I RECENTLY HAD THE PRIVILEGE OF SPEAKING TO A GROUP OF HIGH SCHOOL BOYS. The topic was drug and alcohol use. When I thought about how I would talk with them I decided I didn’t want to just be the mom/parent coach who walked into the room with the usual presentation they may or may not actually hear, I wanted to make an impact.
I began my speech by saying I knew throwing a bunch of statistics at them wasn’t going to impress them because I believe statistics can be manipulated to fit whatever point you’re trying to make (I got several nods in response to this statement). Then I told them I didn’t want to come in with a lecture about drinking because they all have parents who, I’m sure, spend time instructing them on the evils of doing drugs and underage drinking (of course, more nods). And, lastly, I wasn’t going to give a voice to “just say no.”
I shared with them in the only way I thought I might get heard, and that was to boldly tell the story of my experience as the mother of a teenager who began drinking alcohol (coincidentally, at the same age they are right now) as a recreational pass time, but who then fell into addiction by the time he was twenty years old.
That captured their attention.
Many of you know my story, if not you can learn more about it here, but the experience of having a child fall into an addiction to alcohol has deeply changed me. His birth, when I was eighteen, was the other life event that has really shaped who I am today.

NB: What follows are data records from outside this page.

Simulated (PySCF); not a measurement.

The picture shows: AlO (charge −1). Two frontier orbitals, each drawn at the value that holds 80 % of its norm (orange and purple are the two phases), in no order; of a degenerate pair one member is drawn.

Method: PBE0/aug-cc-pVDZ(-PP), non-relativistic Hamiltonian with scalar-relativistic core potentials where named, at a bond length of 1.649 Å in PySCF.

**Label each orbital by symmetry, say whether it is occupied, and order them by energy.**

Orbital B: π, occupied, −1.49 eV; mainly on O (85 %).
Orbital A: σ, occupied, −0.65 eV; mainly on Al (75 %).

I was open and brutally honest with the boys the entire time I spoke . I shared with them my initial denial about my son’s drinking and about how that certainly didn’t help the situation. But, again being transparent, even if I’d been more eyes-open I don’t know if I would have been able to stop the tumble down my son was on.
That’s not an excuse; it’s reality.
He and I had a very close relationship while he was growing up, he would tell you the same thing. But that didn’t stop his addiction from happening.
After I finished sharing my story, I asked the boys to write down on an index card one thing they took away from what I’d shared and one question they had about my experience or about addiction in general. Though I should not have been surprised, I was amazed at the thought-provoking statements and questions they came back with!
Someone in the group wrote, “What is your biggest regret out of everything you told us.”
Of course this made me think.
“Hmmmmm,” I said. “I honestly can’t think of any regret I have about what transpired.”
Do I wish he hadn’t gotten a taste of alcohol so young and become addicted to the way it helped him cope with the stress and challenges in his life during high school? Yes. But I understand why it happened.
Do I wish I’d have listened to my gut when the evidence (smells from his room that were not what I wrote off at the time as “teen boy smells”, missing alcohol from the cabinet, odd sleep patterns) was right in front of my eyes? Yes. Denial can be a powerful parenting obstacle.
Do I wish he would have felt able to come to me sooner and ask for help? Definitely! But, when he was ready, he did come to me and although the experience got much darker before the light, I supported and encouraged him (as I still do today) into what is a healthier version of the teen who inadvertently got addicted to a substance that became his main coping skill.
Regrets in parenting are a waste of time. If you have experienced a personal challenge with your child it’s worth sharing with others so they can learn from your experience; but life is much too short to regret our natural oversights as human beings.
We are parents, not perfect.
We do the best we can with what we know every moment as we raise our children. When we know better, we do better!
If you live with regrets about the way you were parented, or the way you are parenting, STOP. Seek a new approach to developing your most important relationships, don’t waste another moment on “what could have been” or “why didn’t I do this or why didn’t I see this coming?”
My passion and mission in life is to help other parents by speaking, writing, leading workshops, and coaching one-on-one. I don’t do this because I feel as if I’m the perfect parent; I do this because I desperately want to see families become happier, healthier, and more functional. OUR TEENAGERS NEED US.